We live in a noisy, chaotic society. Too often important things are said, but we never hear them. We are too distracted with what the world says is important. We all want to be listened to. Why is that? Because good listening fulfills three of our most deeply felt human needs, needs that cannot be really fulfilled in any other way.
We all need to vent our feelings and find a healthy outlet for them. Within each of us is that need for emotional intimacy. Lastly, and probably most important of all, we have an overwhelming need to have our self-esteem validated and affirmed.
Thus, when we feel rejected or not listened to, our self-esteem is weakened. It is hard to feel whole or complete. Too often when we are in that state, we tend to second guess ourselves and feed our feelings of inadequacy and insecurity. At those times, teenagers are most vulnerable to making bad choices.
As parents, do you really listen to your children? Do you hear what they are not saying? Or, are you lost in the noise of a world that is very narcissistic and self-serving?

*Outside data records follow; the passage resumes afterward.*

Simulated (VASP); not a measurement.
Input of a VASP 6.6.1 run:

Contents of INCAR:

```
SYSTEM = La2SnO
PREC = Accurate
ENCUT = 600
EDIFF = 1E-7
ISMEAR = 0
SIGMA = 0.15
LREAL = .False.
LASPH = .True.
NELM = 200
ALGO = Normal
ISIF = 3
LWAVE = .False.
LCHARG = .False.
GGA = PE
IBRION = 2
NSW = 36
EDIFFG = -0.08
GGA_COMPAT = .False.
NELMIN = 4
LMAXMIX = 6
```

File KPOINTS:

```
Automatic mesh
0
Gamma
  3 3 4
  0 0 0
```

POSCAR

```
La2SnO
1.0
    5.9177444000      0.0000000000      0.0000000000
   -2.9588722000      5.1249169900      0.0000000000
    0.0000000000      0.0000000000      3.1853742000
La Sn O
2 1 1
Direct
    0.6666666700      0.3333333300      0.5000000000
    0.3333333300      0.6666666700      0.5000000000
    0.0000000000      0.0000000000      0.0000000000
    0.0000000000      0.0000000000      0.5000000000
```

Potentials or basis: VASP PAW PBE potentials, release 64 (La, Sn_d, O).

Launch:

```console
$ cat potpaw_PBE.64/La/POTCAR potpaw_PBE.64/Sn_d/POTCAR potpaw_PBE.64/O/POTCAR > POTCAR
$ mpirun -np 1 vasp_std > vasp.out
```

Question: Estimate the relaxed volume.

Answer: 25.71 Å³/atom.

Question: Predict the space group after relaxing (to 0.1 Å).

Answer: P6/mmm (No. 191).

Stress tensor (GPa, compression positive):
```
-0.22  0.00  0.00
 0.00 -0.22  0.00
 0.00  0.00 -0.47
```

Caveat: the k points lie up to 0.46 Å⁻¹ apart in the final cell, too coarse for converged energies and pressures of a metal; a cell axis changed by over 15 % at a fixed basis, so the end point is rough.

Listening effectively means being present with one's mind and heart. You cannot really listen, if you are watching a ballgame or fixing the car. Simple distractions can often block or distort some very vital information that might be critical to your parent child relationship.
Mr. & Mrs. T. are very loving parents. They have three high school age children. The oldest is seventeen and a senior. He is a good student and athlete.
The second child is an eleventh grader. He too is a good student and athlete, but definitely walks to a different drummer. He is very verbal and independent.
Their third child is a ninth grader. She is a girl, a brilliant student, but not an athlete at all. Her excitement is the theater and the school orchestra. She is outstanding in both.
As a family, they are very close and supportive of each other. They have dinner together every night and go on family vacations together. But, there is tension.
On the surface, they look like the all American family. They seem to do all the right things, and for the most part they do. However, they are being victimized by a world that is being paralyzed by subtle noise and chaos.
Their once stable family meal has become like the automat. People gather, eat in ten minutes and leave for an important school or business related activity. The family conversation that was once very focused and productive is now very fragmented and disjointed.
On the surface, everyone seems to be managing, except for the second son, A.J. A.J. is the middle child. He's the child that walks to a different drummer. Externally, he does all the right things. Like his big brother, he is a good student and athlete. Unfortunately, internally he is very conflicted and tormented. He has tried to share some of this struggle, but no one has heard his cry above the noise and chaos.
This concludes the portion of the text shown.